In addition, China and India are among the largest spirits markets in the world. In fact, the report points out that if all consumption, registered or unofficial, is taken into account, only Russia would rival them.

In both countries, newly affluent consumers are seeking a prestige lifestyle in which alcohol can, and usually does, play a part. But while both giants are changing and opening up, the report contends that “much remains to be done before the potential of either market can be fully realised”.

It goes on to suggest that India “possesses several strengths”. While it began the process of economic liberalisation a decade later than China, the report states that India is now “far more advanced in its corporate structure and institutional infrastructure”. And this is reflected in direct foreign investment by liquor companies, which is considerably higher in India than in China.

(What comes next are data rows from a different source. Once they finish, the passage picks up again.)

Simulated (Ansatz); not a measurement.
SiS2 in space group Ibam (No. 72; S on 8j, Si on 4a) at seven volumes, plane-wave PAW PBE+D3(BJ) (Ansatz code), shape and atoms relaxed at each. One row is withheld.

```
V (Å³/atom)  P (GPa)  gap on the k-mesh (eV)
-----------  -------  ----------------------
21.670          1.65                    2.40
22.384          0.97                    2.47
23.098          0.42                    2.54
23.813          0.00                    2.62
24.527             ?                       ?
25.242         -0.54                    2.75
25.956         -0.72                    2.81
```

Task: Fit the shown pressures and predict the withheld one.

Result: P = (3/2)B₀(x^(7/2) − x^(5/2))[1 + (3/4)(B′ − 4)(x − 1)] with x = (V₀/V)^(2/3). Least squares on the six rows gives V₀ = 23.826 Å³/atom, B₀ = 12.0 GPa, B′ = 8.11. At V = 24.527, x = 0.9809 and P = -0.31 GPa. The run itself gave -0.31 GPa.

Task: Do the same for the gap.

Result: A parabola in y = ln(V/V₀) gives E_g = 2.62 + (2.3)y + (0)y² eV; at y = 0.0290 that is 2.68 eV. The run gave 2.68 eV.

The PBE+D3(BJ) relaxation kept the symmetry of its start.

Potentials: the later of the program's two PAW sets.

However, the report does warn that India “remains hamstrung by bureaucracy at all levels”, and that while corruption undoubtedly flourishes in both countries, India has the greater problem in this regard.

On the other hand, the report also warns that the Chinese Government has a history of periodically and arbitrarily singling out companies and individuals as a way of controlling the industry. For instance, the last import boom was effectively extinguished in the mid-1990s after the Government launched a campaign against conspicuous consumption, which was targeted at business leaders and local politicians. That said, this time the Government’s liberal approach seems to be more permanent, the report states.

Another factor which appears to weigh in India’s favour is Indians’ familiarity with Western-style spirits. Indians consume IMFL (Indian-made foreign liquor) whisk(e)y, rum, brandy and country liquor (usually molasses-based), with the vast market for local Indian whisk(e)y coming in at 75m cases a year, the report points out. “So it is more a case of importers encouraging trade-up from local whiskies to international brands in India.”

In China, on the other hand, rice spirits and wine are by far the largest drinks categories. “There is a big job to be done by foreign investors in educating consumers about Western categories and brands,” the report contends.

Where China appears to score better is in its more developed retail infrastructure. Both countries suffer from inadequate distribution systems, but China has a growing network of hypermarkets and supermarkets which can sell alcohol, in addition to the traditional channels.

By contrast, India has no supermarkets that can sell alcohol, the report points out, and in most States there are very few modern liquor outlets, and relatively few bars. While neither country has developed a network of independent importers capable of launching international brands not wishing to work with multinational subsidiaries, China is more developed than India in this area, although most of the independent importers are regional.

However, as is so often the case in the alcohol market the critical difference between the two countries from the industry’s perspective comes down to tax. In China, the import duties and other taxes are comparatively low, at 15% cash-in-freight (CIF). But in India imports are subject to 150% CIF, as well as many State and local taxes.